They’re Closing In

, , , , | Right | June 10, 2020

I am working at a home goods and decor store. We close at 9:00 pm, but we are not allowed to shut down the registers or lock the doors until every customer is out of the store.

One evening, around 8:55 pm, I am getting ahead of our closing duties by sweeping around the entrance of the store. The closing manager and one other coworker are at the cash bay checking out the last customers of the day. A massive pickup truck is parked rather close to the entrance with the headlights glaring into the store and the engine left idling. I notice that the driver is a middle-aged male who is looking down at his phone. Since our customer demographic is typically female, I assume he is just waiting in the car for our customers at checkout.

The two customers leave, but they get into a different car and drive away. The manager follows them up to the door to lock it since it is now 9:00 pm. He gestures towards the truck.

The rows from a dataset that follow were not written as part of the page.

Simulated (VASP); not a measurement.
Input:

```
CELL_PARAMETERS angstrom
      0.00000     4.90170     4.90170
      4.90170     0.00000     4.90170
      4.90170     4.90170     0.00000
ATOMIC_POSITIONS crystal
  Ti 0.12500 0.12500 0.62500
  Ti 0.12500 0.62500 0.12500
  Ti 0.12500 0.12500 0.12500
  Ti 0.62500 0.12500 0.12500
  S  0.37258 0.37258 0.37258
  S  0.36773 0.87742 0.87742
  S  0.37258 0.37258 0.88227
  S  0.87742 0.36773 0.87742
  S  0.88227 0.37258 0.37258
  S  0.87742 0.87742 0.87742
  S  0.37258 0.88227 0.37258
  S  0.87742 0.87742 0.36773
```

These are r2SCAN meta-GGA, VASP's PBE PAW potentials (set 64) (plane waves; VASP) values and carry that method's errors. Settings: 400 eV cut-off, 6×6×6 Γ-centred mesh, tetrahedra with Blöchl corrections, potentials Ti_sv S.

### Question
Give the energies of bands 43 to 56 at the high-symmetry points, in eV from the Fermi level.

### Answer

Manager: “Is that a customer?”

Me: “I don’t think so. I thought he was waiting for those two ladies, but I guess not. He has been playing on his phone the whole time, so maybe he is waiting for someone from the sports store next door.”

Manager: *Locking door* “Well, it’s nine, and we are officially closed.”

The manager goes to cash out the drawers while my coworker and I finish the sweeping. I am still near the entrance when I hear someone trying to pull open the door, followed by knocking. I look over and see the man from the truck at the door, looking into the store. He starts shouting through the door.

Customer: “The doors are locked!”

Me: “I am sorry, sir, but we are closed.”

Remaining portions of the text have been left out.